That's what I thought too. This should work:
Interpret any binary vector $(x_{i})_{i=0}^{n-1}$ as $\sum_{i=1}^{n-1}x_{i}t^{i}$, where $t$ is a root of $f(x)=\frac{x^{n}+1}{x+1}$ in an algebraic closure of $\mathbb F_{2}$ (in other words, we consider the map $(x_{i})\mapsto\sum x_{i}t^{i}$, which is a group homomorphism from an $n$-dimensional vector space over $\mathbb F_{2}$ onto the additive group of the field $\mathbb F_{2}(t)$).

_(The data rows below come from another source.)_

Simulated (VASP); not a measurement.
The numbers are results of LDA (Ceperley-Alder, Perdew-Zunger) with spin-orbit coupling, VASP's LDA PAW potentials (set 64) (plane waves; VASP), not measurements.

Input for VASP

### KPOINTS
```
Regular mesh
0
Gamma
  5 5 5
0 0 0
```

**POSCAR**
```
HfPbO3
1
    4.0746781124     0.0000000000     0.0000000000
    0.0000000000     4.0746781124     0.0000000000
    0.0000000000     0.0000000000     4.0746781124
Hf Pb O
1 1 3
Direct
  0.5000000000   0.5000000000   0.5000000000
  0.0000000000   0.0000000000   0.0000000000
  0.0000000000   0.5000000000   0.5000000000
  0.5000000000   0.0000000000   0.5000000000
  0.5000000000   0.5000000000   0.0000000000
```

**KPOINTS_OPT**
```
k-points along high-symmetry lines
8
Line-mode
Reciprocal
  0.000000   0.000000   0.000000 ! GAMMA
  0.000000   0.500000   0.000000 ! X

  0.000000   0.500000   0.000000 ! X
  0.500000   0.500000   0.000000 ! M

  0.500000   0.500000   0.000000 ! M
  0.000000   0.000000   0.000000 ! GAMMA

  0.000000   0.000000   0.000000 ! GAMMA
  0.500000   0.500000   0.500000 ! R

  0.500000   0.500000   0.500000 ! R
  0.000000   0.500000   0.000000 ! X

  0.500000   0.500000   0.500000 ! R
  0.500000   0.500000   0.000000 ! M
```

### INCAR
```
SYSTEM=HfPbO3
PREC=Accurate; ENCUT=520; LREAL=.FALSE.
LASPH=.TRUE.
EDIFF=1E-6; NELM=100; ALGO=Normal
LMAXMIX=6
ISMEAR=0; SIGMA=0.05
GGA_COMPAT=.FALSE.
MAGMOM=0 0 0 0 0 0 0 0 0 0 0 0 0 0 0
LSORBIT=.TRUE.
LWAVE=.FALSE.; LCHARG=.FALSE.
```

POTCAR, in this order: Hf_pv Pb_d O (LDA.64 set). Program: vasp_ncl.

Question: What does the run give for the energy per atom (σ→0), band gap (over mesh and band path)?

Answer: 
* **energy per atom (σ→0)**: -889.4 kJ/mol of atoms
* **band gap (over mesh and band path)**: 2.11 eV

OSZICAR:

The $k$'th rotation of our vector $(x_{i})$ will then represent $\sum x_{i}t^{k+i}=t^{k}\cdot\left(\sum x_{i}t^{i}\right)$. If the rotations are not linearly independent, then a sum of several of them is equal to zero, and through the homomorphism described above this means $p(t)\cdot q(t)=0$ for polynomials $p,q\in\mathbb F_{2}[x]$ of degree $\le n-1$. One of these ($q$, for example) is just $\sum x_{i}x^{i}$, so $f$ does not divide it (because not all $x_{i}$ are $1$). Since $f|pq,\ f$ must divide $p$, and this means that $p=f$, i.e. the sum of all of our $n$ rotations of the initial vector must be zero. This sum, however, is equal to the vector having all entries equal to $1$, because the initial vector has an odd number of $1$'s. We have a contradiction.